Information contained in this publication is intended for informational purposes only and does not constitute legal advice or opinion, nor is it a substitute for the professional judgment of an attorney.
Staffing companies and employers using all tools at their disposal to recruit workers may face increased risk following the Ninth Circuit’s recent opinion in Loyhayem v. Fraser Financial. In Loyhayem, the court found that calling potential workers’ cell phones with pre-recorded voice messages could violate the Telephone Consumer Protection Act (TCPA), unless the workers had previously consented to the calls. In light of Loyhayem, “cold-calling” prospects using this method may subject companies to class actions carrying risk of substantial statutory damages.
Background
The TCPA is a federal statute that restricts artificial or pre-recorded voice messages, i.e. “robocalls,” to residential phone lines and cell phones, as well as calls made by an automatic telephone dialing system to cell phones.1
The TCPA specifically requires different rules for cell phones as compared to residential phone numbers. Further, for calls to cell phones, including text messages, the TCPA distinguishes the type of consent that is required prior to placing the call depending on whether the call is made for an informational purpose or for an advertising or telemarketing purpose.
Violation of the TCPA gives rise to high statutory damages of $500 per negligent violation, and $1,500 per willful or knowing violation. Thousands of TCPA cases are filed every year, though to date the vast majority have not concerned employment issues.
Lower Court Opinion
In Loyhayem, the plaintiff alleged that he received a pre-recorded call that left a voicemail message regarding job recruitment from the defendant company. The plaintiff alleged that the prerecorded call was sent using an automatic telephone dialing system.2 He further alleged that he did not expressly consent to receiving such a call and had not provided his telephone number to the defendant and claimed that the call violated the TCPA.
The district court dismissed the plaintiff’s action for failure to state a claim. The court held the TCPA did not prohibit making job-recruitment robocalls to a cell phone number. The court focused on the implementing regulations regarding advertising and telemarketing calls to interpret the TCPA as only prohibiting robocalls to cell phones when the calls are made without prior express written consent and include advertising or telemarketing. The plaintiff appealed.

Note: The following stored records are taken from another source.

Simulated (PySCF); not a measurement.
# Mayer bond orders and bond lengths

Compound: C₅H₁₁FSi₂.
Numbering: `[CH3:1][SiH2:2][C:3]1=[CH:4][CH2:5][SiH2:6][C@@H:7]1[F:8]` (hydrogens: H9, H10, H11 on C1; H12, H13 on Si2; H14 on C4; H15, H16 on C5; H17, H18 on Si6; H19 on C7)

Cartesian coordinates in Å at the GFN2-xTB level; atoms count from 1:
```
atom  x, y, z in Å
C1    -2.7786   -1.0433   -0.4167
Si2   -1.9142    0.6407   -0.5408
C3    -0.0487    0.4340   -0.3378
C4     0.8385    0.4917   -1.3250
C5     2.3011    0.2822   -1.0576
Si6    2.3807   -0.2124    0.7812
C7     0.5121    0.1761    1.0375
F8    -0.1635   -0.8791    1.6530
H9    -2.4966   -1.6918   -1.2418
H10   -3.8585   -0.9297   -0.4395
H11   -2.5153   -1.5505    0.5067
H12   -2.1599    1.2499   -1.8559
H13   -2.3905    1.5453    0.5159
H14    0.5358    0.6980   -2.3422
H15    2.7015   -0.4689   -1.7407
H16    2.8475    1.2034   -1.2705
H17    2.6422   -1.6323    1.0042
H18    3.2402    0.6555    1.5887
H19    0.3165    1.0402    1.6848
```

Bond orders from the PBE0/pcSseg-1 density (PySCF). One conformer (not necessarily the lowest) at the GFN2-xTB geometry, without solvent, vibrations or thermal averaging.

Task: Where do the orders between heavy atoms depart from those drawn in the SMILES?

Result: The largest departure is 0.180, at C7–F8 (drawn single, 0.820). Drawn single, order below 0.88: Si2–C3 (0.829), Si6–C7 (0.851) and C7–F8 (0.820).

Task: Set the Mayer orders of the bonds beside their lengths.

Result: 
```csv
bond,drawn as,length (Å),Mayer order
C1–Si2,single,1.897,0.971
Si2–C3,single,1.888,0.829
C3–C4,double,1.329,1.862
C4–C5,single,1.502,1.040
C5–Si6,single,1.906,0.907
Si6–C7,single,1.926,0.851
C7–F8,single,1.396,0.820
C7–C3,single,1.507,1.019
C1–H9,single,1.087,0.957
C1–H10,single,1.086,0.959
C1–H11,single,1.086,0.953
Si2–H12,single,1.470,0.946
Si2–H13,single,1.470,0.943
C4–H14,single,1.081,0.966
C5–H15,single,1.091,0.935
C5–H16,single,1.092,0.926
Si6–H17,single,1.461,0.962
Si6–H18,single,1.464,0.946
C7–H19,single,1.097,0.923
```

The Ninth Circuit’s Opinion
The Ninth Circuit agreed with the plaintiff that the district court misread the TCPA’s prohibitions. The court found that the TCPA’s prohibition is broad and applies to “any call” to a cell phone, regardless of content, unless the call is made for emergency purposes or with the prior express consent of the person being called. The plaintiff alleged the call he received from the defendant was not made for emergency purposes, and he did not expressly consent to receiving it. Therefore, the plaintiff’s allegations that the defendant robocalled him without prior written or verbal authorization were enough to survive a motion to dismiss.
In reaching its holding, the Ninth Circuit explained that, with a few limited exceptions, robocalls—including job-recruitment calls—made to a cell phone require prior express consent, which may be provided orally or in writing.3 In contrast, robocalls to cell phones that contain advertising or telemarketing content require the additional hurdle of prior express written consent.
Key Takeaways
- As the Ninth Circuit noted, consent can provide a defense to TCPA claims. As a result, employers may be able to mitigate risk by obtaining consent at the point of collection of the cell phone number, preferably in writing so that there is a record of it that cannot be easily disputed later by a plaintiff. Consider having the consent language and procedure reviewed by an attorney for compliance with the TCPA.
- Be aware of the distinction between the type of consent: prior express consent (informational) vs. prior express written consent (telemarketing/advertising). Prior express consent is required for all prerecorded or artificial calls or text messages sent by an automatic telephone dialing system, including calls placed by employers or job recruiters. Courts have previously found prior express consent from the act of providing one’s cell phone number.
- Mere posting of an individual’s telephone number on a biographical webpage, career networks such as LinkedIn, or otherwise in publicly available online materials may not satisfy the requirement of prior express consent to receive calls or text messages to that number.
- Understand and manage vendors that place calls to cell phones on the company’s behalf. Plaintiffs have argued that businesses are liable under the TCPA for calls made on their behalf by a third party if the call is made using an automatic telephone dialing system or an artificial or prerecorded voice and without the proper consent.
In addition to the issues related to consent, there are further issues that employers need to consider for complying with the TCPA. If your company is using technology to place calls using an automatic telephone dialing system or an artificial or prerecorded voice, consider engaging an experienced attorney to review and evaluate the procedure for compliance with the TCPA.
See Footnotes
1 47 U.S.C. §§ 227(b)(1)(A)(iii), and (b)(1)(B); see also In the Matter of Rules & Regulations Implementing the Tel. Consumer Prot. Act of 1991, 30 FCC Rcd. 7961 (2015).
2 In Facebook, Inc. v. Duguid, the Supreme Court provided much-needed clarity as to what qualified as an “automatic telephone dialing system” (ATDS). Facebook, Inc. v. Duguid, 141 S. Ct. 1163 (2021). The issue of whether the call to the plaintiff was made with an ATDS was not considered on a motion to dismiss in Loyhayem. Generally, determining whether a call or text was placed using such a system is a key component of analyzing TCPA liability, and may provide additional defenses to TCPA actions depending on the circumstances.
3 The FCC has created several narrow, content-based exemptions to this broad prohibition, but none of those exemptions applied in this case. See 47 C.F.R. § 64.1200(a)(1)(iv), (a)(9).